1. Greet each at the same place. (In general, standardize.)

2. Talk with them for a minute where you meet them. This will allow their heart rate to normalize. Chit chat.

3. Chit chat continues as you take them to wherever you will get your info.

4. Once there, explain what is going to happen.

a. I'm going to ask you for some general information.
b. I'm going to explain what will happen the rest of the day.
c. Then I'll take you to your first interview.
d. Ask if they have any questions on the process.
e. Take the general info.
f. Explain the process. Include timing, interviewers, types of interviews, roles and titles when you know it, lunch schedule, rest rooms, what to take, what to leave where you are.
h. Escort them...


Gareth's picture

Thank you Trandell & Mark,

They will be in the same position that I was 2 years ago, so I will be able to understand how they feel.

I look forward to the future 'cast.

Gareth's picture

Hi All,

Just wanted to take 5 minutes to report back on the last two days.

I feel that both days have been very rewarding and I learnt a great deal.

I never really understood how much hard works goes on 'back stage' during the interview days. I can only remember one occasion on each day that I managed to sit down and have 10 minutes to myself. Running around between the Ground, 4th, 5th & 6th all day surely has worn me out!

I think the main points I've learnt is how important it is to be over organised , be nice and early, smile as much as possible and talk your heart out.

One thing I found difficult is having the sense of guilt knowing if they have not got the job. One lady during the morning interview, which I had a good 20 minutes chatting too, came across very well but failed to shine in the interview. Knowing how much she wanted to job I feel sorry for her.

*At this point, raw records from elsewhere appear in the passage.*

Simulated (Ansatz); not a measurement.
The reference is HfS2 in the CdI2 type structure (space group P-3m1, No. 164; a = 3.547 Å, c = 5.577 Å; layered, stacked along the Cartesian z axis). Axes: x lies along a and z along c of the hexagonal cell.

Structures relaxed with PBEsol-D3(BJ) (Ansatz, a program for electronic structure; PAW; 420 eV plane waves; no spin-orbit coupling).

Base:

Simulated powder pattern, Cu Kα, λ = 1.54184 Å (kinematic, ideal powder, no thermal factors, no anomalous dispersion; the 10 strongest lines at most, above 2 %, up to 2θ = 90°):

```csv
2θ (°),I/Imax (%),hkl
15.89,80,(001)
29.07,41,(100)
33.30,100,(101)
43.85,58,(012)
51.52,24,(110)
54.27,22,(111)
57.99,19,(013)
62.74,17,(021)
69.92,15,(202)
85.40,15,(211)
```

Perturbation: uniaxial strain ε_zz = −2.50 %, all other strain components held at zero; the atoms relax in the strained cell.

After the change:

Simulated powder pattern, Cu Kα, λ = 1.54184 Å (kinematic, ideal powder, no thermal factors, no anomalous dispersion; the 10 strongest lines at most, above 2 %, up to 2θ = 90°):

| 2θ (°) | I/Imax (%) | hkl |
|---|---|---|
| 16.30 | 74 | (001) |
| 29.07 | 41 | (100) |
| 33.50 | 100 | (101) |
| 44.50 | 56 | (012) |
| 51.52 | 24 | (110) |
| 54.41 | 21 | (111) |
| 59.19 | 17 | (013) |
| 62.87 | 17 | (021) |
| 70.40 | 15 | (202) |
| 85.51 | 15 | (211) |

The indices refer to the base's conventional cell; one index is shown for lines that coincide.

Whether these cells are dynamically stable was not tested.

Saying that however, the last but one interview (from speaking to the people who interviewed her) went very well. I know, like the last person, how much she wanted the job. To think that within two weeks she will receive a phone call offering her the jobs has made me very happy.

The other bonus from the two days is that I got to work closely with my new level 2 manager. Based on her feedback I've made a very good impression and I do plan on contacting her again to thank her for giving me the opportunity to take part in the interview process.

My next step is to help with the actual interview itself!

Oh and Mark, thank you very much for the tips you posted. I printed them out, remembered them and used them when meeting every one of the 14 candidates. I found they flowed very nicely and helped relax everyone.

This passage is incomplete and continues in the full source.